The Counter Ransomware Task Force (CRTF), which was set up to bring together Singapore Government agencies across relevant domains to strengthen Singapore’s counter-ransomware efforts, released its report today.
The recommendations in the CRTF Report serve as a blueprint to drive Singapore’s efforts to foster a resilient and secure cyber environment, domestically and internationally, to counter the growing ransomware threat.
The setup of the Counter Ransomware Task Force (CRTF) was first announced by Senior Minister Teo Chee Hean at the Singapore International Cyber Week 2022. The CRTF is chaired by the Commissioner of Cybersecurity and Chief Executive of the Cyber Security Agency of Singapore (CSA) David Koh, and comprises senior representatives from CSA, Government Technology Agency, Infocomm Media Development Authority, Ministry of Communications and Information, Ministry of Defence, Ministry of Home Affairs, Monetary Authority of Singapore, and Singapore Police Force, as well as support from the Attorney-General’s Chambers.

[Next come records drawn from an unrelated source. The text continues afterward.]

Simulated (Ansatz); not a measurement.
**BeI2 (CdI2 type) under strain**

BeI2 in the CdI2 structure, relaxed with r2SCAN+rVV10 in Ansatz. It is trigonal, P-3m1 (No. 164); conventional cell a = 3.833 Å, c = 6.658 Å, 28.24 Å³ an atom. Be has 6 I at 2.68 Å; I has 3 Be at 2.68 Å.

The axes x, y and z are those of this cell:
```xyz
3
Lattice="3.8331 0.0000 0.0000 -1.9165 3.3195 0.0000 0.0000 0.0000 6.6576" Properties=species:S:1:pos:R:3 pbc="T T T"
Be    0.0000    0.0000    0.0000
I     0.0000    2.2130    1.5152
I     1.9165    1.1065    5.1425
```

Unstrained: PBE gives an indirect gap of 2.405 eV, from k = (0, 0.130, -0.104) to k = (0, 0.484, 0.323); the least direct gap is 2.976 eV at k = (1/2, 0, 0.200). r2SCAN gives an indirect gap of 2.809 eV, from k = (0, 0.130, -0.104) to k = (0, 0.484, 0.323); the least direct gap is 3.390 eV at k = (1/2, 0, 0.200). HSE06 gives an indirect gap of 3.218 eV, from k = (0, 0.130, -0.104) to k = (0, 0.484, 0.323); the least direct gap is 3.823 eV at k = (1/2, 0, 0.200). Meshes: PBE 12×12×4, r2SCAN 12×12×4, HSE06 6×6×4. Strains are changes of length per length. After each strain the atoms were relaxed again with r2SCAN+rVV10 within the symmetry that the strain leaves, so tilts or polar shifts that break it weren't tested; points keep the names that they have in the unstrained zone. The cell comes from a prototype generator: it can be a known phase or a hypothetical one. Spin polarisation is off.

The ransomware threat has grown significantly in scale and impact and has become an urgent problem for countries around the world, including Singapore. It is inherently an international problem, as attackers conduct their operations across borders and jurisdictional lines to evade justice. Fuelled by illicit monetary gains, ransomware has raised a criminal ecosystem, offering criminal services from unauthorised access to targeted networks to money laundering services.
To effectively counter the ransomware threat, it is important that Singapore addresses the ransomware problem as both a cross-border and cross-domain challenge. To address the ransomware problem, other countries should also take similar steps domestically to coordinate their cybersecurity, law enforcement, and financial regulatory agencies, and support global cooperation.
The work of the CRTF culminated in three key outcomes. First, it developed a consolidated understanding of the ransomware kill chain, upon which Government agencies can coordinate and develop counter-ransomware solutions. Second, it reviewed Singapore’s policy towards making ransom payments to ransomware actors. Third, the CRTF recommended the policies, operational plans, and capabilities under four pillars of action that the Government should consider to counter ransomware effectively.
Pillar 1: Strengthen defences of potential targets (such as Government agencies, critical information infrastructure, and businesses, especially small and medium enterprises) to make it harder for ransomware attackers to launch successful attacks.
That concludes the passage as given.